Electronic – Is it safe for micro to switch pins from input to output in a loop

avrmicrocontrollerteensy

I'm trying to make use of a keypad that I took out of a phone which has 3 columns and 4 rows. I've traced out the schematic on its PCB and figured out a way to drive it that I think might work, but I'm not sure whether it's safe for the microcontroller (it's a teensy++ 2.0 in this case, but I think the answer would be the same for most AVR microcontrollers).

The way the keypad works is that it has 3 pins out for column 1,2,3 and 4 pins out for rows 1,2,3,4 when you press a button to completes a circuit between the row and column that the button is in.

So the circuit I designed would work like this: I have 3 output pins connected to the columns and 4 input pins connected to the rows. I would cycle through the columns putting a high signal and then reading the rows to see if any button was pressed.

I realized one safety issue with this design which is that if you hold down two buttons on the same row, there would be a short between two different columns and since one was set to output high and the other output low that could create an overcurrent condition (like it described in http://www.ruggedcircuits.com/10-ways-to-destroy-an-arduino).

To resolve that I had the idea to make the column output pins actually input pins when they're not being used to output a high signal – and adding pull down resistors to my row input pins. What this would mean though is that I'm flicking the pins between input and output mode in a loop that repeats every 15 ms (since I sleep for 5 ms between polling the columns).

Is it safe/healthy for the microcontroller to switch its pins between input and output in a loop of about 15ms? or could this circuit be made safe in a different way?

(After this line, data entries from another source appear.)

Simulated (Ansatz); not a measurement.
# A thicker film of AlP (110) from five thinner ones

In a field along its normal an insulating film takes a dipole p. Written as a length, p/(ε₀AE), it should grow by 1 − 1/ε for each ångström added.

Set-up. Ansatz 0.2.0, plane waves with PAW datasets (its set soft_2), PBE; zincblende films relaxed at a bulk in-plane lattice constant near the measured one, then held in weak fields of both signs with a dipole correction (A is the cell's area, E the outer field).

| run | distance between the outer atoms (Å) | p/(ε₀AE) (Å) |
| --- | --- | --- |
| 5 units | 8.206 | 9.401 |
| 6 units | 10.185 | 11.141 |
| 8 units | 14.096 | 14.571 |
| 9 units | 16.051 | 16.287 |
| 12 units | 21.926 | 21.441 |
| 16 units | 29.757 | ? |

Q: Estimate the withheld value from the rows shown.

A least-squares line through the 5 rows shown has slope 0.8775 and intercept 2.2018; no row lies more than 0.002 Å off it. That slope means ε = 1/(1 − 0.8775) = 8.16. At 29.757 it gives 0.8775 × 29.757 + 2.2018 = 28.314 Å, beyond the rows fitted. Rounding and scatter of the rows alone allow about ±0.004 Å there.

I would also really appreciate any links to pages that describe which basic circuits with input/output pins are safe and which aren't.

Best Answer

What you describe is the standard way of scanning a matrix keypad. Essentially you are using the outputs as open-collector / open-drain (because you switch between output+low and input). For chips that do not have this possibility a diode can be put in series.

Switching a pin between input and output is totally safe and valid, it is done all the time, when a standard (push-pull type) pin is used to implement protocols like I2C and dallas/maxim 1-wire that need an open-collector output.

Depending on the value of your pull-up resistors you might need to wait a little between switching to a new output and reading the inputs. A few ms would be a starting point.

To suppress key bouncing it might be advisable to have the readings of a key no less than 50 ms apart. This can be used to derive your timing plan.

You seemed to be a little worried about doing things as fast as a few ms apart. For a microcontroler running at a few MHz that is thousands of instructions apart!